Aluminum Fuel Tank - About 15 gallons

NOTE: There is ONE tube shock conversion that has an upper bracket located inside the trunk next to the tank that interferes with placement of the tank. The green arrow points to the shock bracket and you can see how it's keeping the tank from moving to the dotted red line. Not all shock conversions have this bracket. I've had two different tube shock conversions on my car and the tank would have fit with no problem.

I don't do a whole lot of long distance driving but it doesn't take a real long drive to bring the stock tank down to 1/4 on the gas gauge........... and seeing as I've run out of gas twice at the 1/4 mark..... I figured there had to be something better. And then there's the annual trip to The British Invasion in Stowe Vermont where exits are 10 - 15 miles apart and there's not necessarily a gas station at the end of the exit ramp.

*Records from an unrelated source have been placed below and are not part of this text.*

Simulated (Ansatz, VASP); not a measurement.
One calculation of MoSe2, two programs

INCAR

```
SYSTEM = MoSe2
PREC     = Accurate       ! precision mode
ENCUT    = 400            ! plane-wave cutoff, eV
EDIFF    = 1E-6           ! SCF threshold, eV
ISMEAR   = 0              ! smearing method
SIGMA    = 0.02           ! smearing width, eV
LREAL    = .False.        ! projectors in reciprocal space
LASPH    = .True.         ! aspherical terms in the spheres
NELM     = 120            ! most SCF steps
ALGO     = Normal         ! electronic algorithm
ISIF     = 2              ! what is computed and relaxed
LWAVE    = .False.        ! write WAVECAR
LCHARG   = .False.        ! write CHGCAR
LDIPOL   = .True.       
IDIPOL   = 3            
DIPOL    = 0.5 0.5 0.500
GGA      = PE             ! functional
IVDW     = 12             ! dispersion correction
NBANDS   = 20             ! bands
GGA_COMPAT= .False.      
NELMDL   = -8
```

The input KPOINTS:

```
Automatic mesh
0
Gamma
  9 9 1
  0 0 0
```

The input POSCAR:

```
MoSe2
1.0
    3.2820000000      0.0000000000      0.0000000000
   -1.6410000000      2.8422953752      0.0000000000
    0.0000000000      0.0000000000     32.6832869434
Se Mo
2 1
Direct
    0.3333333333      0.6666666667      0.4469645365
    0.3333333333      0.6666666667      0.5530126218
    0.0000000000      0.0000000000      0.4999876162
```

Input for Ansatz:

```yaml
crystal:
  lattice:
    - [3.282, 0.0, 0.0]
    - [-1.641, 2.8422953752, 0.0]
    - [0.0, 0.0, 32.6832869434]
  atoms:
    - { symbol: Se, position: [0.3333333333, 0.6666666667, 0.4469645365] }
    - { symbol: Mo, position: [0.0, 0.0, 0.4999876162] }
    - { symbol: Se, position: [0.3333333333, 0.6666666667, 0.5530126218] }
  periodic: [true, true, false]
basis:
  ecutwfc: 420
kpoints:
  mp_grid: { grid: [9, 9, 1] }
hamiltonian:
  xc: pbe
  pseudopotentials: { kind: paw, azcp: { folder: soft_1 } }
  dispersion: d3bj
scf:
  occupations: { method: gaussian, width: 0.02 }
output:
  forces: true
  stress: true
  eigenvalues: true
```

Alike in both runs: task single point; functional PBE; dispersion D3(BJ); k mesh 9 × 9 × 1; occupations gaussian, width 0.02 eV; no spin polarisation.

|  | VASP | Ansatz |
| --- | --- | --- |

My plan was simple.........more capacity and in an aluminum tank that won't rust over time. The capacity of the stock tank seems to depend on what resource you're looking at. Two of my reference books say 13.5 gallons for '69-'72 and 12.9 gallons from '73 on. My driver's manual that came with the car says 11.4 gallons..... then factor in that no one in their right mind ever fills the stock tank all the way up......unless of course, you love the smell of gas permeating the cabin.  Maybe the 11.4 capacity in my manual was Triumph's way of saying .... the tank may hold 13 gallons but don't even think about putting that much in it! Finally there was price......... a stock capacity aluminum tank from Moss was $620 and TRF was $700! And steel tanks weren't a whole lot cheaper.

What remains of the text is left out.